How many times have you heard your flute students play sharp when the dynamic is forte and flat when the dynamic is piano? I’m pretty sure it is one of those examples where you would say, “If I had a nickel for every time I heard……., I’d be rich”. So how can you help your students learn to play in tune regardless of the dynamic marking? The answer lies in helping them understand how to change the direction of the air at the different dynamic levels, rather than rolling in and out, as is commonly taught in school music programs.
The first aspect you need to address with the students is developing a consistently fast air stream regardless of the quantity of air one is blowing. I explain it by saying that when we first start playing, air speed and quantity are like a married couple going hand in hand. Air speed and air quantity need to get a divorce, go their separate ways. The air speed (and the size of the aperture) is pretty consistent regardless of dynamic or register. What changes with different dynamics is the quantity of air and the direction of the air stream. How can you teach this kind of steadiness of the speed of the air stream? I like slow melodies (like the chorales so many bands use to warm up), Remington intervals and slow scale exercises. Pay particular attention to not just blowing on the notes but blowing between the notes.

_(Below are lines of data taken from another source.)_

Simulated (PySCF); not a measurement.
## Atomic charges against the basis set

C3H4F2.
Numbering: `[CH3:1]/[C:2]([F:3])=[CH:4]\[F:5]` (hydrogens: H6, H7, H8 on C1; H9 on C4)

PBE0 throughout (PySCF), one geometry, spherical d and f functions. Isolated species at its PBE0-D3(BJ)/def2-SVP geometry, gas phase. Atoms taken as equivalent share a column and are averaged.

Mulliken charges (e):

Here’s an example of a simple scale exercise you can use with all your winds. You can adapt it for keys your students know and/or use it for teaching unfamiliar keys (for flutes in band, that would be sharp keys). I believe the only way you can really learn to blow with steady air is to play slowly. Finger technique is a distraction to learning to blow steadily, so remove it and encourage your students to pay attention to how the air moves through the line and between the notes.
Secondly, the guidelines for staying in tune through all dynamics are for loud dynamics, blow down more by reaching forward with the top lip, and for soft dynamics raise the air stream by pushing the bottom lip out more. Remember Independence for Lips? Getting good control of the direction of the air takes attentiveness and practice. Here is an exercise I recommend doing with a tuner. First, have the student establish a good baseline pitch for the given note at mezzo forte. Then have them start the same note as softly as possible, with a light and fast air stream, gradually get louder and then diminuendo again while maintaining the pitch center. Do this exercise first with a tuner, but with more experience, try it by ear to further train your ear. Finally, have the student try diminuendos of different lengths, first longer duration and then gradually shorter note values.
Helping your students learn to play in tune at any dynamic level is about making sure they understand the necessary physical skills and helping them developing their ears.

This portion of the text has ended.